Childhood Guns


Mine is a green WW2 era American machine gun. His is a Mauser ‘machine pistol’. I remember its box magazine and the ‘broom handle’ pistol grip. We are pointing the barrels into the camera lens. Above them, our ten year old grins.

The photo’s colours are a mix of faded oranges and black green shadows. It’s the closest link I have to any childhood friendships. A relic from my Summit Flat days. When afternoons of ‘war games’ with hordes of boys from our block were the norm. The other kid is my ‘best’ childhood friend. My constant comrade in arms in the shifting armies of our block.

When my parents moved out, I kept in touch. Then Black July happened. My parents made food deliveries to my friend’s place. We didn’t play outside during those visits. His family were their usual quiet selves. A few months later, they left the country. It was the era of aerogrammes – useless to the friendship of ten year old boys.

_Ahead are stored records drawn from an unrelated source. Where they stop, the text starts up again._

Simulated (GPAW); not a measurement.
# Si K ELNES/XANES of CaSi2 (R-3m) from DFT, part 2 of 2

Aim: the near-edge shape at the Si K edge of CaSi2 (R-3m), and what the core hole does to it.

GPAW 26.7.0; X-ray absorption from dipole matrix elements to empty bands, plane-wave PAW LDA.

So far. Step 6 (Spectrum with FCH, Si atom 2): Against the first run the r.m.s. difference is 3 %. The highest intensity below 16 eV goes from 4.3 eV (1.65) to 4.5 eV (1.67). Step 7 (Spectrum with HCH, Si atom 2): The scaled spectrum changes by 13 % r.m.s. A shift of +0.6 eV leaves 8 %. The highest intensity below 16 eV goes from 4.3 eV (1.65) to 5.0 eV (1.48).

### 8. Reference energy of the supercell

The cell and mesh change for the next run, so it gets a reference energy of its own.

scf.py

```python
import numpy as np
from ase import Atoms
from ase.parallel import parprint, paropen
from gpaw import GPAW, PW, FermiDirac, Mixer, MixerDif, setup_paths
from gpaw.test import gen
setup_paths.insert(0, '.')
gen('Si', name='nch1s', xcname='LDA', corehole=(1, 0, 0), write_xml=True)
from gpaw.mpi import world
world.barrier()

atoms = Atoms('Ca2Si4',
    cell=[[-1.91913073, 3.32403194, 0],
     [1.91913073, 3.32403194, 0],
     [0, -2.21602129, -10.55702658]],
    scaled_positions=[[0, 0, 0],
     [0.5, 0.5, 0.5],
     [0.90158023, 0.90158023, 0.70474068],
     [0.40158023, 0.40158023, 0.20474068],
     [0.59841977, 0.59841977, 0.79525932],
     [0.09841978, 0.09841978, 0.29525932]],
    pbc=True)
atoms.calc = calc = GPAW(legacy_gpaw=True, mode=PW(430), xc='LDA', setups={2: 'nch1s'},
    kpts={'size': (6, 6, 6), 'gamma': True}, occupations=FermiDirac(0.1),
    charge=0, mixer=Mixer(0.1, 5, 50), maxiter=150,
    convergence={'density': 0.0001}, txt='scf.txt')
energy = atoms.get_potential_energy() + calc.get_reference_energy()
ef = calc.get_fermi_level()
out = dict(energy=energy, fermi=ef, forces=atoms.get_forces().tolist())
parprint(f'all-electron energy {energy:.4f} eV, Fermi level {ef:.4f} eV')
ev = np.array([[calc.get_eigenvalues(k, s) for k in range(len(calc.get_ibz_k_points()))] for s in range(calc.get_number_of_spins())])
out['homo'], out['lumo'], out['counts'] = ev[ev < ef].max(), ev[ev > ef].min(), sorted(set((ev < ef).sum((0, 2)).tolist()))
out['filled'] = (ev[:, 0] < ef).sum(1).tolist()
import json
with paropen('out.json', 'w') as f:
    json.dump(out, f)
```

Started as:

I developed new friendships. They lacked the intensity of the excitable hordes I knew in the “the flats”. As an adult my own period of exile led to friendships in multiple cities and continents. The technology of ‘keeping in touch’ never substituted for the chance meet ups, the casual conversations. Nomadism has no time for friendships to gel, for understandings to bond.

As adult I ‘reconnected’ with my childhood friend, now in Australia. In classic early twenty-first century fashion, it was through Facebook. We did the usual – liked photos of our kids. Skyped a few times. When we went silent, it was in the mutual unspoken realisation that we have little in common in our adult lives beyond polite conversation.

It’s a contrast to Mrs C and her friends. Some she knows from grade six. Their husbands have friendships from school sports teams. They shared road trips, big matches, dinner dances, and the key stages of their lives. They were bridesmaids and groomsmen at each other’s weddings. A network of common relatives, friends of relatives and relatives of friends bind them. Bonds defying the distance of exile. They had time for the foundations of their friendships to dry. On these they build the shared experiences of their lives. They even accepted me into their circle.

In the last decade I realised the value of such connections. I’m grateful the realisation came at this stage of my life. When I understand what a waste of time regrets and resentments are.

Which side of the childhood friendship wall are you on? My side or Mrs C’s?